Setting an ambitious agenda, the World Bank has fixed an 'expiration date' for extreme poverty by approving a plan to end the global menace within a generation by 2030.

Washington: Setting an ambitious agenda, the World Bank has fixed an 'expiration date' for extreme poverty by approving a plan to end the global menace within a generation by 2030.

"We are no longer dreaming of a world free of poverty. We have set an expiration date for extreme poverty. With commitment, cooperation, and the vision of leaders from around the world, we have great faith that we can make it happen," the World Bank President Jim Yong Kim told a news conference on Saturday.

Endorsing the World Bank's goal in a communique, its 25-membered Development Committee said that reducing the percentage of people living on less than USD 1.25 a day to three percent by 2030 will require strong growth across the developing world and translation of growth into poverty reduction to an extent not seen before in many low income countries.

Notably, India accounts for one-third of the global poor.

A new analysis of extreme poverty released by the World Bank earlier this week showed that there are still 1.2 billion people living in extreme poverty (21 percent of the developing world population in 2010) and despite recent impressive progress, Sub-Saharan Africa still accounts for more than one-third of the world's extreme poor.

"I have no doubt that the world can end extreme poverty within a generation. But it's not a given and we cannot do it alone. It requires focus, innovation and commitments from everyone. This endorsement is an important step. If we succeed, together, we would have accomplished an historic milestone," the World Bank President said.

The committee also called on the World Bank Group to remain committed to all client countries, paying special attention to countries and regions with the highest incidence of poverty and to Fragile and Conflict-Affected Situations, as well as to the particular challenges facing small states.

The committee stated the goals must be achieved without jeopardising the environment, magnifying economic debt or excluding vulnerable people and welcomed the commitment of the World Bank Group to work with the international community to improve the indicators related to environmental sustainability.

"The welfare of current and future generations requires securing the future of our planet, ensuring social inclusion, and limiting the economic debt inherited by future generations," it said.

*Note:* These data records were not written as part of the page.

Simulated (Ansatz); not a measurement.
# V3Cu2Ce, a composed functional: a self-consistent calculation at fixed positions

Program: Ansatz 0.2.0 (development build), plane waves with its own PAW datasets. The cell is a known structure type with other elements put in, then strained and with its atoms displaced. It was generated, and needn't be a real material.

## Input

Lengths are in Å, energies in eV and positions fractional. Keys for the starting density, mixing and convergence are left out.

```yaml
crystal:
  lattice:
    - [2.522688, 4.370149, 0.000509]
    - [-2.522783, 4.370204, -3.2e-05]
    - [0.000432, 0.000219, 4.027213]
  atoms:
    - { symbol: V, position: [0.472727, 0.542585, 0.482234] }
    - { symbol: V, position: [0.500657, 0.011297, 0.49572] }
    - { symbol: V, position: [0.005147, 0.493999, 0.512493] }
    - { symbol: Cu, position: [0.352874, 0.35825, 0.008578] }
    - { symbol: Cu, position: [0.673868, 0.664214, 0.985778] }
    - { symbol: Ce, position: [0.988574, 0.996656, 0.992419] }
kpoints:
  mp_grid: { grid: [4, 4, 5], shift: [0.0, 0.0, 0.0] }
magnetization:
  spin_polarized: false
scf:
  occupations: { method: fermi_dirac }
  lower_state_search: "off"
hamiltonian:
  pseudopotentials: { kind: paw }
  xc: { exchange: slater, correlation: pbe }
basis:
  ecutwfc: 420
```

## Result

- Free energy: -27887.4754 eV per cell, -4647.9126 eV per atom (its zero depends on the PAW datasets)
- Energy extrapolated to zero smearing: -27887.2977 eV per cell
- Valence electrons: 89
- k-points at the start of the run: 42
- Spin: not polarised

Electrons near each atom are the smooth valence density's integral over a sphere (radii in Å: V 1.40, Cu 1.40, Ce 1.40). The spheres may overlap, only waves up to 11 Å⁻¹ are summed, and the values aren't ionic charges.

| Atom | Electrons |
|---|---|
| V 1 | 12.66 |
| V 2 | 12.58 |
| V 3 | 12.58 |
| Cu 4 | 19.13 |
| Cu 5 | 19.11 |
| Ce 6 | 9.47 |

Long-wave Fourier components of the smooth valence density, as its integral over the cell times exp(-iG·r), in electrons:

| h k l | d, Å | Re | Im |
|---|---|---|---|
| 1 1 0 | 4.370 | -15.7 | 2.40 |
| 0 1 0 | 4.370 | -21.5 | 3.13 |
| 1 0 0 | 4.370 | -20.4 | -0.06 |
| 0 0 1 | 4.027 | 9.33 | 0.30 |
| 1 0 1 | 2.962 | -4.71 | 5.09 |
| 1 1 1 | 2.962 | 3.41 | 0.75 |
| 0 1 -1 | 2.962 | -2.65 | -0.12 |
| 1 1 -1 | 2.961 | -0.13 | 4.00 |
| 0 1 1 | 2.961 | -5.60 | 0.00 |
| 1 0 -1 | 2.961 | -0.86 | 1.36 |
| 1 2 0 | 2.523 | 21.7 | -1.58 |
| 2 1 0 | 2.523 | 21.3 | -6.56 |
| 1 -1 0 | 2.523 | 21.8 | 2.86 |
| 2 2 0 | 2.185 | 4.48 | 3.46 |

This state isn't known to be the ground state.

The goal of shared prosperity -- fostering income growth of the bottom 40 percent of the population in every country -- will not be achieved without addressing inequality, it said.

Shared prosperity also means focusing on those who, although not currently poor, are vulnerable to falling into poverty.

Investments that create opportunities for all citizens and promote gender equality are an important end in their own right, as well as being integral to creating sustained economic growth, the communique said.